The Salary Privacy Act—Stacking the Deck

Story E. Cunningham

Job interviews and salary negotiations have always been a sort of poker game. Now, in California, employers are required to show their hands, while candidates can keep their cards close to the vest.

The Salary Privacy Bill, AB 168, enacted by Gov. Jerry Brown on October 12, 2017, prohibits California employers from asking job candidates about their prior salaries, either orally or in writing, and prohibits employers from using an agent to get the information. The law applies to both public and private employers of every shape and size.

California is not the first to pass a law of this kind. San Francisco, New York City, Philadelphia, Delaware, Puerto Rico, and Massachusetts have already passed similar laws. The law has recently been challenged in Philadelphia by a lawsuit that argues that the law violates the First Amendment rights of local businesses.

What does this mean for employers? They will have to rewrite their job applications to remove the box requesting current salary information and will have to instruct recruiters and interviewers to not seek that information from applicants. They may have a much harder time gauging market trends for determining how much to pay employees, and might need to resort to hiring pricey compensation consultants which would be prohibitive to many small employers. If they do not want to lose out on a candidate who is in demand, they may offer more in salary than they otherwise initially would. The new law allows job candidates to bluff as to their current salaries, but if a candidate asks, employers must put their cards on the table and provide a pay scale for the relevant position.

Employees making top dollar at their current jobs might want prospective employers to know what they have been earning in order to give them an edge in negotiations. In that event, and if the applicant “voluntarily and without prompting” provides his or her current salary information, then and only then, the employer can use it in determining that applicant’s salary.
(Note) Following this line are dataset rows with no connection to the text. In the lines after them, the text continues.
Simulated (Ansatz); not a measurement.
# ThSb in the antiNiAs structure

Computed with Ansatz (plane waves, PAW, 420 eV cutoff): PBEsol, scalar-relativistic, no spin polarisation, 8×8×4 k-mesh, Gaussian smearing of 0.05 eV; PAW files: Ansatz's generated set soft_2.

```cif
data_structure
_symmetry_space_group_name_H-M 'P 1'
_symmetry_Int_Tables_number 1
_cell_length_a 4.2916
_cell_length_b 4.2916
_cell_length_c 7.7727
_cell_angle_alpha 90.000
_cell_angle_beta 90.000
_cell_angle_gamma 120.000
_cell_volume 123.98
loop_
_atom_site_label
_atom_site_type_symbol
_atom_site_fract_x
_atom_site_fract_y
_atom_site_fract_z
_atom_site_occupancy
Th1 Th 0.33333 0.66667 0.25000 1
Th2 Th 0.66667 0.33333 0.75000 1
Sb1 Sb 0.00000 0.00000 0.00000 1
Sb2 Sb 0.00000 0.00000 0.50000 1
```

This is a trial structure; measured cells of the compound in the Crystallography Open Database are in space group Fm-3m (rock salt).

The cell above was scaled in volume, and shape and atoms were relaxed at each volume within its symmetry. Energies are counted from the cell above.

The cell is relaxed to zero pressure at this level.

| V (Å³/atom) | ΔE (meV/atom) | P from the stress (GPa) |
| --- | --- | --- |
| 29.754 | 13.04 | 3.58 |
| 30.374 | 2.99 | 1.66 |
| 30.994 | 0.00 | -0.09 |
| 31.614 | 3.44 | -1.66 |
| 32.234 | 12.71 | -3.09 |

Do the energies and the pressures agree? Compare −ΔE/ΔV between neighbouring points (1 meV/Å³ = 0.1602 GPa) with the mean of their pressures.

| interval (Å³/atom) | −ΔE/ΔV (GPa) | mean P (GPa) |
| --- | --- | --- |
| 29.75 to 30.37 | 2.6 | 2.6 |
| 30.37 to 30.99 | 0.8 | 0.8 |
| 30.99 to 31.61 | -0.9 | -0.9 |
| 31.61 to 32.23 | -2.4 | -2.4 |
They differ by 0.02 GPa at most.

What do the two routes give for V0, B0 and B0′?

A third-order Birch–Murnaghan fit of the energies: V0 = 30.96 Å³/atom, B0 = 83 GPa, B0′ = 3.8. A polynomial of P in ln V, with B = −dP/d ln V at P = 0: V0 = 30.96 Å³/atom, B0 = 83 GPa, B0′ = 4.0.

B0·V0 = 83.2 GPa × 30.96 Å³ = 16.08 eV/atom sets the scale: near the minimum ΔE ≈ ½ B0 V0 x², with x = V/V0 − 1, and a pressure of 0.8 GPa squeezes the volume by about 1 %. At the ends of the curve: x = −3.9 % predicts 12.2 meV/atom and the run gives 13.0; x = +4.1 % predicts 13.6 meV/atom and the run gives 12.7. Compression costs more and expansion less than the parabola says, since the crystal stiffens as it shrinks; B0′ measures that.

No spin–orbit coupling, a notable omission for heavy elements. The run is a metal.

The new law is touted as an affirmative step toward closing the gender wage gap that has spanned generations. Its sponsors assert that if historically underpaid women are compelled to reveal what they are being paid, that information (which is arguably less than similarly skilled and experienced men), will perpetuate pay discrimination between the sexes. However, for employers trying to negotiate and determine how much to pay a job candidate, this new asymmetry of information has stacked the deck against them.